In Luke 12, Jesus shared with his disciples an important perspective on worry and anxiety that we need today. The bottom line of his words is this: If we realized how valuable we are to our father in heaven, we would know that he is going to take care of us, and we wouldn’t be anxious.
Jesus makes a comparison between how God takes care of the birds and the flowers and how he will take care of us. Since we are more valuable to him than birds and flowers, will he not take care of us? So, Jesus taught us to trust in our father God who loves and cares for us. He doesn’t want us to be consumed with anxiety.
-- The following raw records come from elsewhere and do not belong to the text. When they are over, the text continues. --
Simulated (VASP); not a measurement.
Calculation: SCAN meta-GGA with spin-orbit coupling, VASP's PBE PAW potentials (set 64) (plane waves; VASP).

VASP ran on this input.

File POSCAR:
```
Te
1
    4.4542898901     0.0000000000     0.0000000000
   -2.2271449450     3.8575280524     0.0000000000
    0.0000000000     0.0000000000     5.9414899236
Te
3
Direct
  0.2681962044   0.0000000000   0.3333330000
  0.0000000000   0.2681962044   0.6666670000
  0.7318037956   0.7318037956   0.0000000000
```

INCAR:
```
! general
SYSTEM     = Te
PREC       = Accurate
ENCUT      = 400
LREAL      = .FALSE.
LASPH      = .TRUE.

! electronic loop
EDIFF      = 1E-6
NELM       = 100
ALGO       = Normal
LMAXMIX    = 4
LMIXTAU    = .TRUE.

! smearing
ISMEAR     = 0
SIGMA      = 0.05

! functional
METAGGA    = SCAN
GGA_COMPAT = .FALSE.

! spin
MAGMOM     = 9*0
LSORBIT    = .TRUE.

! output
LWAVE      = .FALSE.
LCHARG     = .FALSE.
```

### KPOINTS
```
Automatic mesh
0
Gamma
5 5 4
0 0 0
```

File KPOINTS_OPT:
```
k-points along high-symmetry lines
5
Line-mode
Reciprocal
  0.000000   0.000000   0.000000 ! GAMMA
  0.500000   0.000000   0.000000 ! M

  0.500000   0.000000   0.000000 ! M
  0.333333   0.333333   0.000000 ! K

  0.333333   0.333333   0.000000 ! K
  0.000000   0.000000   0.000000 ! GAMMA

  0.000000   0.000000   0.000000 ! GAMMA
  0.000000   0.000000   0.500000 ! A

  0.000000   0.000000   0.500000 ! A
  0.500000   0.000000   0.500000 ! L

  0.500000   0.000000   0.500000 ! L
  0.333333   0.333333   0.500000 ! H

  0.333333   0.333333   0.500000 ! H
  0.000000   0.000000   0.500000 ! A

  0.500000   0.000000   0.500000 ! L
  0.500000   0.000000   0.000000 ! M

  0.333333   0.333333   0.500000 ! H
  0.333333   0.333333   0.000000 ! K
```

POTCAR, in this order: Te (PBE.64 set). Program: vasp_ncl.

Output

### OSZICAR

But worry and anxiety can be persistent and stubborn, and sometimes it can feel like we are powerless against its control. Philippians 4:6-7 gives Paul’s direct counsel on the issue of anxiety. It reads, “Don’t worry about anything, but in everything through prayer and petition with thanksgiving, present your requests to God. And the peace of God, which surpasses all understanding, will guard your hearts and minds in Christ Jesus.”
From this, Paul simply commands the Philippian Christians to stop worrying. That may not seem like realistic advice to someone who has been locked up in anxiety for years, yet it makes clear that God himself doesn’t want us to live in worry. In fact, it is written with emphasis: Be anxious, be fearful, be fretful … about nothing! The reason is that anxiety erodes a person’s confidence and trust in God’s guidance and provision. It trains us to think, “I am really on my own here … I may not make it through … I have to figure this out by myself.” But God doesn’t want you to live like that.
Going further, Paul doesn’t merely say that we should stop being anxious, he says we should replace worrying with something else: prayer. It is not just that we should stop worrying, it is that we need to replace anxiety with prayer and any fixation on anxious thoughts with a focus on the Lord. Prayer is talking with God, and it should be instinctive and constant throughout our daily lives. And Paul indicates here that as we talk to God and make requests, we move closer to God.
There’s a big payoff for a life that is characterized by prayer. It is a peace that comes from God that surpasses understanding. So, peace finds its source in prayer. Even in the midst of the chaos and trials of this life, there is a peace that comes from God and is able to guard and protect your mind through Jesus Christ. Think on that, and then go to God in prayer. And then, keep on doing that. He wants to hear from you.
All of this is available to anyone who believes in Jesus Christ, who trusts that he died for their sins, and who knows the free gift of salvation in Christ. May you find peace through prayer in the challenging days ahead!